U.S. Sen. Jeff Sessions and Donald Trump go way back.
How, exactly? The United Nations of course, writes Elise Viebeck of the Washington Post.
As Viebeck explains, a $1.2 billion proposed renovation of the U.N.’s New York City headquarters brought the two men together in opposition.
Trump, whose Trump World Tower is across the street from the building, sharply criticized the move saying the organization was “a mess,” and that the 10-figures project was “unnecessary.”
Sessions — no fan of the U.N. either — heard about Trump’s views and looked him up:
[T]he Alabama Republican and former Sen. Tom Coburn (R-Okla.) invited him to come to Washington to talk about building renovation and air his criticism of the U.N. project at a Senate subcommittee hearing.
The result was the best congressional testimony Sessions says he had ever heard. Even now, as Trump’s sole Senate endorser and the heart of his presence in Washington, Sessions loves telling the story. That’s partly because he likes to do his Trump impression.
“Y’all are gettin’ taken to the cleaners!” Sessions said while mimicking Trump in a recent interview, his accent drifting somewhere between Queens and the Alabama Gulf Coast. “There is no way it should cost that much! … If you give it to me, I’ll save you a billion dollars!”
The relationship persists, writes Viebeck, and culminated in Sessions’ endorsement of Trump despite Texas Sen. Ted Cruz‘s aggressive wooing of Sessions. Their rapport has also come to have a personal basis, political affinities aside:
Eleven years have passed since that hearing, and sitting in his office on Capitol Hill, Sessions can’t suppress his natural affection for Trump. So perhaps it’s no surprise that the ultra-conservative southerner has become Trump’s main man in Washington as the leading presidential campaign careens toward the Republican convention.
“I think he can win, and I believe he will,” Sessions said. “He will need to continue to flesh out the details of his policies. But his instinctive response to Americans’ current situation has been pretty darn good.”

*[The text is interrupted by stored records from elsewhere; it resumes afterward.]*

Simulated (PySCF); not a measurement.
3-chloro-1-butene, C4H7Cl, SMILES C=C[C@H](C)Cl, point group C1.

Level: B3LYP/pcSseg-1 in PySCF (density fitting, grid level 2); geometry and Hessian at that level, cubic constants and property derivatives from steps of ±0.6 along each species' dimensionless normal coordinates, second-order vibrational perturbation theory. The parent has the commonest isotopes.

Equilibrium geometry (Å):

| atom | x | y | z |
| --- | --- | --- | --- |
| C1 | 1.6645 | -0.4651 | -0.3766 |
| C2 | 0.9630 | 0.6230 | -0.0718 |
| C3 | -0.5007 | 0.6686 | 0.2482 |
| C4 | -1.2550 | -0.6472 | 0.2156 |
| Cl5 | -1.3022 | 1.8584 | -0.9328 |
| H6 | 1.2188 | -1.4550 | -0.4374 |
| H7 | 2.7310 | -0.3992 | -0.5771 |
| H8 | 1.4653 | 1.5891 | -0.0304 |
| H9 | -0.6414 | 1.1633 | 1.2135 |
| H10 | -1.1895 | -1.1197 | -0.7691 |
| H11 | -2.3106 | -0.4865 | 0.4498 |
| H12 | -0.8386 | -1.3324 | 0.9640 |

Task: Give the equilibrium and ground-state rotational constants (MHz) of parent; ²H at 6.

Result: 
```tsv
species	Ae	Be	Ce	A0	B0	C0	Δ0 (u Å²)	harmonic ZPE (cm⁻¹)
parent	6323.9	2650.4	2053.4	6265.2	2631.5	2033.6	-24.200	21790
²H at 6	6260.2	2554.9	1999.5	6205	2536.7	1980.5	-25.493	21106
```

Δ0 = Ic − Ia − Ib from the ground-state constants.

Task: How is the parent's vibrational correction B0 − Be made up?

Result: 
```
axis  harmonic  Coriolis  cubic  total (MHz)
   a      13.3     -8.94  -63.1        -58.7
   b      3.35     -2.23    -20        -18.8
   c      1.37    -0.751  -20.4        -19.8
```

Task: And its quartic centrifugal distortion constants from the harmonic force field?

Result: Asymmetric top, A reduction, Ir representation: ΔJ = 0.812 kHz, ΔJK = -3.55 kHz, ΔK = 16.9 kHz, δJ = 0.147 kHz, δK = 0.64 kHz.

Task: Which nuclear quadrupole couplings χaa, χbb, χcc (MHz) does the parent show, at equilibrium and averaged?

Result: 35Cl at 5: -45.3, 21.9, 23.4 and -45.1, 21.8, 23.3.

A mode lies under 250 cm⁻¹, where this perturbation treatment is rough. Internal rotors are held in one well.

Sessions described why he thinks Trump appeals to a large swath of voters that are seemingly his opposite — neither rich nor well-educated — and why his ostentatious lifestyle and private jet don’t put off supporters.
“I do think it’s one of the charms he has. It’s more of a blue-collar attitude, but he is so proud of that plane!” Sessions said. “He doesn’t try to be cool, like, ‘I’m a rich person.’ He says, ‘Let me show you this, let me show you that!’ He takes you around and he wants to show you his towers.”
Could Sessions even be a VP pick for Trump, who has said he wants a consummate insider to help balance his outsider, populist-driven style? Don’t count it out, writes Viebeck:
A Trump-Sessions ticket would permanently link the political odd couple, with their collision of North and South, brash and mild, business and politics. But the two are already joined by their controversial drive to pull the GOP — and through it, the country — toward nativism on immigration, trade and foreign policy.
“Sessions and Trump are united in the conviction that public policy in the United States should be tailored toward the interests of American citizens,” said Stephen Miller, a longtime Sessions aide who departed for Trump’s campaign in January. “That should be a non-controversial thought, but it is not in our politics today.”